Part 1: Unethical Employee Behavior: How To Catch It Before It Happens

Push people into a financial corner and they can justify all kinds of conduct they might not otherwise

It’s no great stretch to say that stress in one’s personal life can affect one’s work life. Only the most priestlike among us can keep work life and personal life completely separate. Personal stress comes in many forms: from relationship troubles, to health problems, to financial distress.

And while each can lead to a range of erratic or unexpected behavior at work, of most concern to compliance teams is unethical behavior. Specifically, the kind that might lead employees to believe the solution to a personal problem is violating a firm’s code of ethics and, say, using insider information to execute a personal stock trade.

And while all the above-mentioned personal stressors have the potential to create financial hardship, and lead an employee to use his or her position to try and turn things around, financial distress probably creates the most direct behavioral connection between the personal problem and perceived workplace solution. Following is a list of telltale behaviors compliance officers should keep an eye out for in this regard.

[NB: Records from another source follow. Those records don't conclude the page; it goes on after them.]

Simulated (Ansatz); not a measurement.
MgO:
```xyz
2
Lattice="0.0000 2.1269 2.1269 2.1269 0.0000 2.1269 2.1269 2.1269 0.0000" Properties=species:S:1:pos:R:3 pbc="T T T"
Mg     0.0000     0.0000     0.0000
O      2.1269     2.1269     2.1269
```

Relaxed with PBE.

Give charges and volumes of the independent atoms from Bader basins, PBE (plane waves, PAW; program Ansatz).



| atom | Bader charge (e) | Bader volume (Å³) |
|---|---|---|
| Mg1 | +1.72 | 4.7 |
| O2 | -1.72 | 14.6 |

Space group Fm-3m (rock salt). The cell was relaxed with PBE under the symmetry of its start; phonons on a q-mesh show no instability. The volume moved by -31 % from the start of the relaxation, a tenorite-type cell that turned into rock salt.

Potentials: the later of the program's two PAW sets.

This is a likely sign of personal financial distress. If you’re astute enough in the first place (not everyone is) to participate in your employer’s retirement plan—to have the foresight to understand there will come a time when you either can’t work or won’t want to work—then you’re likely astute enough to know not to touch these retirement monies prematurely. There are also serious tax consequences related to prematurely getting into your 401K. Given all this, an action like this won’t be taken lightly. 

An employee taking out a loan against his or her 401K will necessarily involve the cooperation of the company’s plan manager or someone in human resources. It will be well worth a compliance officer’s time to check in regularly with the appropriate person on this sort of thing. And it’s not just loans. Discontinuing 401K contributions is another sign an employee might be living financially close to the bone.

There’s simply no reason an employee would ask an employer for an advance on a paycheck unless that employee were in some kind of tight financial spot. Whether because of poor budgeting or an unexpected expense, it’s not the kind of thing one does unless absolutely necessary.

It’s worth considering offering payday advances as a service to employees, whether directly or through a responsible third-party provider. This will prevent employees being preyed upon by the payday loan industry: something that could leave them in even more financial distress. Employees can also turn to other employees for emergency “loans” in tight spots. A compliance officer would be wise to stay tuned-in to either kind of employee behavior.

If employees are taking more unexpected time off than usual, it could mean they need that time—9 to 5 time—to deal with personal financial issues, perhaps to talk to banks or creditors. And it’s not just that they might need uninterrupted time for this, the kind they can’t manage at work. They might also want that time to be private, for fear their personal financial woes will be overheard by others in the workplace.

An employee suddenly missing a lot of work might also mean transportation issues, like unaffordable car repairs. A more extreme but still plausible explanation for missing work might also be a second job overlapping with the primary one. Stories of people working two or even three jobs to make ends meet are all too common.

Presenteeism is the idea that employees are at work even when they shouldn’t be. If they’re paid hourly and there’s little or no sick time to take, or they’ve used it all up, they may feel they have no choice but to show up to collect their full pay. Work performance may suffer as a result, or they may be angry or exhibit poor morale. This is something HR may have a handle on, or better yet the organizationally aware, roving compliance officer: tuned into the emotional and operational vibes the employee base is giving off. 

On a similar note, compliance officers also ought to keep their ears pricked for sudden and unusual requests for overtime. There’s no mystery here. Working more at your existing job to make ends meet beats having to trundle off to a second to do the same.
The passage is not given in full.